Modern English Brings “Mesh & Lace” to Johnny Brendas
Modern English lead singer, Robby Grey, had a challenge for the sold out crowd at Philadelphia’s, Johnny Brenda’s: “I bet a lot of you have never heard, ‘Mesh and Lace’!” The audience roared in response, but while the band’s 1981 debut brilliantly exemplified the post-punk aesthetic pioneered by bands like Joy Division and Bauhaus, most people are only familiar with their 1982 hit, “I Melt With You”. The irrepressible love song from their second album, “After the Snow” was featured in a myriad of movies and TV shows, starting with Valley Girl in 1983. It was an unflinchingly romantic song at a time when lyrics were a lot more cynical and served as the soundtrack to many a teenage romance.
“I Melt With You” may have been one of those songs that helped define the era, but it didn’t define the band’s sound. It was another type of love song that kicked off the night and set the tone for the show. “Dance of Devotion” featured Grey proclaiming, “You didn’t know how much I wanted you/You didn’t know how much I needed you”. It was more Sex Pistols than Spandau Ballet and served as a not-so-gentle reminder that before there was New Wave, there was Punk.
The current tour relies heavily on “Mesh and Lace”, which gave the crowd of Gen-Xers and Fishtown millenials the chance to hear several songs that haven’t been played live since the early ‘80s. “The Token Man” relies heavily Stephen Walker’s distinctive keyboard work while; “Smiles and Laughter” highlights the imaginative guitar work of Gary McDowell. The lyrics to “A Viable Commercial” may not have been particularly complex – it consisted almost exclusively of three phrases – but the rhythm section of bassist Michael Conroy and Roy Martin had the entire crowd bobbing their heads and vibrating along to the music.

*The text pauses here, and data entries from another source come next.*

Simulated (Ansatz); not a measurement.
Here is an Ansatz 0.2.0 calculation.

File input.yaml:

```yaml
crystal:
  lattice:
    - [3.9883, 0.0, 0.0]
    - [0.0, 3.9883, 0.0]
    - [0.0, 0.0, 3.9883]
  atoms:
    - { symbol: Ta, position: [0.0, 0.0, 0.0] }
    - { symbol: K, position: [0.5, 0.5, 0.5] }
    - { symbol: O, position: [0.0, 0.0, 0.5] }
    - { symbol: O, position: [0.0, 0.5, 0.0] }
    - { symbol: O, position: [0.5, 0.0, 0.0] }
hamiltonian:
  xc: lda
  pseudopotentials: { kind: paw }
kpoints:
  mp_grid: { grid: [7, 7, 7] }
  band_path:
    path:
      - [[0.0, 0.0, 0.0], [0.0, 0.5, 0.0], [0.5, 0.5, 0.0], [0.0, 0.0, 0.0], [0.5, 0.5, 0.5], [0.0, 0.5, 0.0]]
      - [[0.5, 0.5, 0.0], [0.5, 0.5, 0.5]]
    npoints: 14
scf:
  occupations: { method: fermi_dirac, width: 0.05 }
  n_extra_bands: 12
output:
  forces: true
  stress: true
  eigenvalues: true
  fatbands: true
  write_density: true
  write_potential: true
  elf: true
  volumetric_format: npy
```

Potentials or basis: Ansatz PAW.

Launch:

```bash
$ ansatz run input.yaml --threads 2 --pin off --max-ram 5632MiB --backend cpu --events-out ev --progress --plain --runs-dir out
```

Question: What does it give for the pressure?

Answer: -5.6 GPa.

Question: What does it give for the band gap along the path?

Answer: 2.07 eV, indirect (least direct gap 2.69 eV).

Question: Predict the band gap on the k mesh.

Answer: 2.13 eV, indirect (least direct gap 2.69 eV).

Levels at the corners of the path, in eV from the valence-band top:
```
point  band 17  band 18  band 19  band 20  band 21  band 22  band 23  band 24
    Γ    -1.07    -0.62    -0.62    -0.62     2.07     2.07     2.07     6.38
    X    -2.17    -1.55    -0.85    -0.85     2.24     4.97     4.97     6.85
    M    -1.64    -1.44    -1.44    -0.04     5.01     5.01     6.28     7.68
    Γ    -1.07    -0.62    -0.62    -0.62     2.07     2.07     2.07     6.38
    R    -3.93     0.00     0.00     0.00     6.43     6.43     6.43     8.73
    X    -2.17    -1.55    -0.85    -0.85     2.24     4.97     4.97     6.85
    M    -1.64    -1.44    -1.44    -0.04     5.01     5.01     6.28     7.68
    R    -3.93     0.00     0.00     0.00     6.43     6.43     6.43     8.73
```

Watching the band play live made one wonder why Modern English never broke out to the same status as similar bands of the era. The similarities between McDowell’s guitar work and that of The Smiths’s Johnny Marr are evident, even though the former predates the latter by a year or two. They were a tighter and more engaging act to watch live than the much-hyped New Order show in New York earlier this year. Grey was charming as he interacted with the audience and his voice sounded as though a day hasn’t passed since those early MTV days.
Any musical act would consider itself lucky to have created a song as iconic as, “I Melt With You”, but Friday night proved that Modern English deserves to be known for more than just one great song.